Achieve Precise Transcription Alignment with cureau/force-align-wordstamps

22 Apr 2025
Achieve Precise Transcription Alignment with cureau/force-align-wordstamps

In the world of audio processing, aligning transcripts with audio files is crucial for creating accurate, time-stamped representations of spoken content. The cureau/force-align-wordstamps API provides a powerful Cognitive Action to seamlessly align audio files with provided transcripts, generating precise word-level timestamps using the stable_whisper model. This functionality is ideal for developers looking to enhance their transcription tasks with high accuracy and reliability.

Prerequisites

Before you start using the Cognitive Actions provided by the cureau/force-align-wordstamps API, ensure you have the following:

  • An API key for the Cognitive Actions platform to authenticate your requests.
  • Basic understanding of how to make HTTP requests and handle JSON data.

To authenticate, simply include your API key in the headers of your requests.

Cognitive Actions Overview

Align Transcript to Audio with Timestamps

Description:
This action aligns audio files with provided transcripts, generating precise word-level timestamps. It leverages the stable_whisper model to ensure high accuracy in transcription tasks.

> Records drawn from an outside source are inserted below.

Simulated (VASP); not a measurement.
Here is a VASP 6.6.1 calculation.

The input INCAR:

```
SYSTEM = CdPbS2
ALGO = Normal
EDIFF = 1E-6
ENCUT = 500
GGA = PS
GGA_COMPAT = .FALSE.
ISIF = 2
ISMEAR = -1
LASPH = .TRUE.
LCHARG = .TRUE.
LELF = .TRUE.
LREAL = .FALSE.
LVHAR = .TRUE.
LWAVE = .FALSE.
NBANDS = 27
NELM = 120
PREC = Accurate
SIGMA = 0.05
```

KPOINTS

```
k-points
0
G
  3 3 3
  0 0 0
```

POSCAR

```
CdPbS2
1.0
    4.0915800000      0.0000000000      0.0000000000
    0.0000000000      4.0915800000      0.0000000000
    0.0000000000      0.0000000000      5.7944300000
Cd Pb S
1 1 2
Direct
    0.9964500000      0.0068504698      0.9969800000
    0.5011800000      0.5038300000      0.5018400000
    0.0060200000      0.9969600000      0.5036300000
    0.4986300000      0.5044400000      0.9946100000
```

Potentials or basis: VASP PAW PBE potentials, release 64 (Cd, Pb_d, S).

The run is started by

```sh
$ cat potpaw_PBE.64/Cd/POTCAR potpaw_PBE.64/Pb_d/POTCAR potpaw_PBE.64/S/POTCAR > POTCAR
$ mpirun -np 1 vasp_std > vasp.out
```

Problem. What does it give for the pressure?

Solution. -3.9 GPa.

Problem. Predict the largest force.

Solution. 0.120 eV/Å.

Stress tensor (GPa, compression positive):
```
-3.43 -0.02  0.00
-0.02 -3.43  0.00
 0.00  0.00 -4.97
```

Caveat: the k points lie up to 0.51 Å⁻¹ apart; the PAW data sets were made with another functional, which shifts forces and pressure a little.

Category: audio-processing

Input

The input for this action requires the following fields:

  • audioFile (required): The URI of the input audio file, which must be a valid URL format (e.g., MP3).
  • transcript (required): The text representation of the audio content.
  • language (optional): The language code for the audio file and transcript. Defaults to 'en' for English.
  • showProbabilities (optional): A boolean indicating whether to display probabilities for the processing results. Defaults to false.

Example Input:

{
  "language": "en",
  "audioFile": "https://replicate.delivery/pbxt/MJgmXOy2ANed1nazwQPaEyP23w4GKmOy4KoWrz9IC7WzXSiN/audio.mp3",
  "transcript": "On that road we heard the song of morning stars; we drank in fragrances aerial and sweet as a May mist; we were rich in gossamer fancies and iris hopes; our hearts sought and found the boon of dreams; the years waited beyond and they were very fair; life was a rose-lipped comrade with purple flowers dripping from her fingers.",
  "showProbabilities": false
}

Output

The action returns an array of objects, each containing the following properties:

  • word: The individual word from the transcript.
  • start: The start time of the word in seconds.
  • end: The end time of the word in seconds.

Example Output:

[
  {"start": 0.78, "end": 0.84, "word": "On"},
  {"start": 0.84, "end": 0.98, "word": "that"},
  {"start": 0.98, "end": 1.24, "word": "road"},
  ...
  {"start": 17.6, "end": 17.76, "word": "from"},
  {"start": 17.76, "end": 17.84, "word": "her"},
  {"start": 17.84, "end": 17.84, "word": "fingers."}
]

Conceptual Usage Example (Python)

Here’s how you can call the Align Transcript to Audio with Timestamps action using Python. This conceptual example demonstrates how to structure your input JSON payload correctly:

import requests
import json

# Replace with your Cognitive Actions API key and endpoint
COGNITIVE_ACTIONS_API_KEY = "YOUR_COGNITIVE_ACTIONS_API_KEY"
COGNITIVE_ACTIONS_EXECUTE_URL = "https://api.cognitiveactions.com/actions/execute" # Hypothetical endpoint

action_id = "043e9650-7be5-4259-87e2-e9b45d4e6b34" # Action ID for Align Transcript to Audio with Timestamps

# Construct the input payload based on the action's requirements
payload = {
  "language": "en",
  "audioFile": "https://replicate.delivery/pbxt/MJgmXOy2ANed1nazwQPaEyP23w4GKmOy4KoWrz9IC7WzXSiN/audio.mp3",
  "transcript": "On that road we heard the song of morning stars; we drank in fragrances aerial and sweet as a May mist; we were rich in gossamer fancies and iris hopes; our hearts sought and found the boon of dreams; the years waited beyond and they were very fair; life was a rose-lipped comrade with purple flowers dripping from her fingers.",
  "showProbabilities": False
}

headers = {
    "Authorization": f"Bearer {COGNITIVE_ACTIONS_API_KEY}",
    "Content-Type": "application/json"
}

try:
    response = requests.post(
        COGNITIVE_ACTIONS_EXECUTE_URL,
        headers=headers,
        json={"action_id": action_id, "inputs": payload} # Hypothetical structure
    )
    response.raise_for_status() # Raise an exception for bad status codes (4xx or 5xx)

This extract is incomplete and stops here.